Drupal platform

Drupal is a free and open-source content management framework (CMF) written in PHP and distributed under the GNU General Public License. It is used as a back-end system for at least 2.1% of all websites worldwide ranging from personal blogs to corporate, political, and government sites including whitehouse.gov and data.gov.uk. It is also used for knowledge management and business collaboration.

The standard release of Drupal, known as Drupal core, contains basic features common to content management systems. These include user account registration and maintenance, menu management, RSS feeds, page layout customization, and system administration. The Drupal core installation can be used as a brochureware website, a single- or multi-user blog, an Internet forum, or a community website providing for user-generated content.

As of January 2013, there are more than 20,100 free community-contributed addons, known as contributed modules, available to alter and extend Drupal's core capabilities and add new features or customize Drupal's behavior and appearance. Because of this plug-in extensibility and modular design, Drupal is described as a content management framework. Drupal is also described as a web application framework, as it meets the generally accepted feature requirements for such frameworks.
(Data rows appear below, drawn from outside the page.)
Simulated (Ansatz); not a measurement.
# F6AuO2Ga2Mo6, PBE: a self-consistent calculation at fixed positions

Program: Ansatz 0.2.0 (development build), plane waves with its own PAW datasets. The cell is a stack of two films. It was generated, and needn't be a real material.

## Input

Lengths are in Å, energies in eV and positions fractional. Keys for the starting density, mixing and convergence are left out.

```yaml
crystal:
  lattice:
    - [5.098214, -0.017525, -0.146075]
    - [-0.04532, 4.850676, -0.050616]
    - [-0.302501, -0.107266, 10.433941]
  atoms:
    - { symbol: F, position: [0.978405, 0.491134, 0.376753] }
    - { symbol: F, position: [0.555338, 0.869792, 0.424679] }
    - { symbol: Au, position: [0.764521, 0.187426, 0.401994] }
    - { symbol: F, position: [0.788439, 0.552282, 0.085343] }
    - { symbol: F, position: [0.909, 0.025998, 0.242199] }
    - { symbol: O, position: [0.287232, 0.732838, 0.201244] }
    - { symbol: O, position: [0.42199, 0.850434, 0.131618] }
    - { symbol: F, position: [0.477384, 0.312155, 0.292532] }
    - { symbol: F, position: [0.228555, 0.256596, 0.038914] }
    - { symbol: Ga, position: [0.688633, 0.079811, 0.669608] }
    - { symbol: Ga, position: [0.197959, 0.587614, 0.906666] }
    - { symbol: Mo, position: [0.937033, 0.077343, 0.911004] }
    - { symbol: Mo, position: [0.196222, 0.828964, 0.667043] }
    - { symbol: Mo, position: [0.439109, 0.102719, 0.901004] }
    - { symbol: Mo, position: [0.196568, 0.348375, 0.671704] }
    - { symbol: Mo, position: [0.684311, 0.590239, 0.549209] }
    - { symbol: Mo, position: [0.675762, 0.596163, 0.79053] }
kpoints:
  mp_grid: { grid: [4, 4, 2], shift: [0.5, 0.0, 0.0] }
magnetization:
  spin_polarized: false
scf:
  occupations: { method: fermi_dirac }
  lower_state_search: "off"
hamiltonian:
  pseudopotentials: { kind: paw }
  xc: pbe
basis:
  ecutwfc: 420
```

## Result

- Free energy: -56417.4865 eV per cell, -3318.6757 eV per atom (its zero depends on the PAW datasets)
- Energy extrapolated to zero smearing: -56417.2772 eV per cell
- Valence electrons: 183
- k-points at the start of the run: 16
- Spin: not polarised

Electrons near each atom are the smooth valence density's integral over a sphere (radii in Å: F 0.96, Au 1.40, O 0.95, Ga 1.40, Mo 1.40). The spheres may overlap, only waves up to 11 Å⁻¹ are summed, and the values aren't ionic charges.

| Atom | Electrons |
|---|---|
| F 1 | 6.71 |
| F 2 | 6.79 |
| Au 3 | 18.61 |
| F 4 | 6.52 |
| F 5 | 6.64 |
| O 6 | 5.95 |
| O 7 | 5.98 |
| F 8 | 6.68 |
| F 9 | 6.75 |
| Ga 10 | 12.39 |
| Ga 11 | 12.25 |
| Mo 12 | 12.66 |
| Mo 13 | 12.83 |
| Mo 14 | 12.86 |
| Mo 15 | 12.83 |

Although Drupal offers a sophisticated programming interface for developers, no programming skills are required for basic website installation and administration.

Drupal runs on any computing platform that supports both a web server capable of running PHP (including Apache, IIS, Lighttpd, Hiawatha, Cherokee or Nginx) and a database (such as MySQL, MongoDB, MariaDB, PostgreSQL, SQLite, or Microsoft SQL Server) to store content and settings. Drupal 6 requires PHP 4.4.0 or higher, while Drupal 7 requires PHP 5.2.5 or higher.